Style

Why Quality Suits Need Canvas

Words | William Phung

We explain the most important hidden detail of a suit: the canvas.

While you might know your Prince of Wales checks from your windowpanes and be able to convert microns to Super counts, often it’s in the hidden details that make all the difference to the quality of a suit. Here, we take a look beneath the surface into what makes the canvas in a suit so important, to give you a better understanding of what to consider on your next suit purchase.

Often referred to as the ‘skeleton’ of a jacket, the canvas is the piece of fabric between the lining on the inside and the cloth you see on the outside. This is what gives the jacket structure, helping to sculpt the shoulders and chest and create a clean roll on the lapel.

Canvas is generally made from a blend of fabrics including wool, cotton, linen and horsehair. Bespoke tailoring will always attach the canvas by hand, stitching it to the cloth of the jacket. At M.J. Bale, we used a specifically designed machine to mimic the hand finishing process. This creates a ‘floating’ canvas and allows the jacket the ability to move with and mould to your body, giving you a better fit over time.

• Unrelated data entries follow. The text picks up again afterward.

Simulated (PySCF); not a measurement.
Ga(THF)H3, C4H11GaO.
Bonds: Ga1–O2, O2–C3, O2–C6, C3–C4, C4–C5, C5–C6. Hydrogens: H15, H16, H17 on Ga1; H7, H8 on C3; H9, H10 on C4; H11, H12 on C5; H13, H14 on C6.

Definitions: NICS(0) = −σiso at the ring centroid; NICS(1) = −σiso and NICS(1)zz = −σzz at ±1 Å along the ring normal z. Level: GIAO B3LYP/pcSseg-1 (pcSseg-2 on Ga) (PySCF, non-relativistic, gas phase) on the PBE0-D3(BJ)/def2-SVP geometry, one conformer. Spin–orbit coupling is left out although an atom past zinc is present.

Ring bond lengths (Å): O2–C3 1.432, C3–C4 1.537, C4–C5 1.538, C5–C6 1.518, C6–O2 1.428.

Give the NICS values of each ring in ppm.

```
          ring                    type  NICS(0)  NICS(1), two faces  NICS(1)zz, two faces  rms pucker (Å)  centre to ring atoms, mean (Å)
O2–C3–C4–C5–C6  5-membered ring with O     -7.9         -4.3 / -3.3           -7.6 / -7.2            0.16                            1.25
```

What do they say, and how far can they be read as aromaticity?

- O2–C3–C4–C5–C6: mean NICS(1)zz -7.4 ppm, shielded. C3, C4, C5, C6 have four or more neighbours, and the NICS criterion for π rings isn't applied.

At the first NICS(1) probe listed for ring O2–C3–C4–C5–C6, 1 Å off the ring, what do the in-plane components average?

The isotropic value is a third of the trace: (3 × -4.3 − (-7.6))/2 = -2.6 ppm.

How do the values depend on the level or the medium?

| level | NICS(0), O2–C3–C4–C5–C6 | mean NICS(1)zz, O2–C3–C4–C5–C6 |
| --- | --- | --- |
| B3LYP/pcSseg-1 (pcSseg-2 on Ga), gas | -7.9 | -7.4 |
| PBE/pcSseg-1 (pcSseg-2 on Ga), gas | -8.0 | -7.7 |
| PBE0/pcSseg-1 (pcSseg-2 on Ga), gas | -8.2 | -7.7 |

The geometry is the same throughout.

The three types of canvassing are full canvas, half canvas and fusing. Full canvas is the most traditional type and is almost only used in bespoke tailoring. It covers the front of the jacket, extending from the shoulder to the bottom of the jacket, giving you structure the whole way down. Our Collection suits, handmade by our artisans in the Iwate Prefecture of Japan, are still made with a full canvas construction and offer one of the best' off the rack' options available anywhere in Australia.

Half canvas construction runs from the top of the jacket, through the lapel down to the top button, or 'breakpoint'. It was created by Edoardo Delassio while working for Canali, in the 'Hitman' suit factory in 1971. Half-canvassing was a mini-revolution in menswear, as you can only change a jacket so many ways. Companies realised they could create a canvas in half the time, improve the price-quality relationship and retain the benefits of a full canvas where it matters; the shoulder, chest and lapels. In only three years, 90% of all jackets in Italy were made with half canvas. An easy way to tell if the jacket is half or full canvas is to rub the jacket in between your fingers near the top button. You should be able to feel the canvas beneath the cloth, and it should move freely. If you can still feel that coarse fabric at the bottom of the jacket, it's a full canvas. We use a floating half-canvas in our Classic and Blue label suits to create an accessible price point and retain the best features of a canvas construction.

Fusing, the final method of construction, involves bonding the inner and outer cloth panels of a suit together to create a sense of structure. It's a technique usually only reserved for 'deconstructed' shirt blazers (blazer with no canvas or shoulder pads) to maintain lightness and a shirt-like appearance. In suiting, fusing creates a flat appearance that looks stiff and creates the impression that the suit is wearing the owner and not the other way around. Simply put, it just isn't cricket.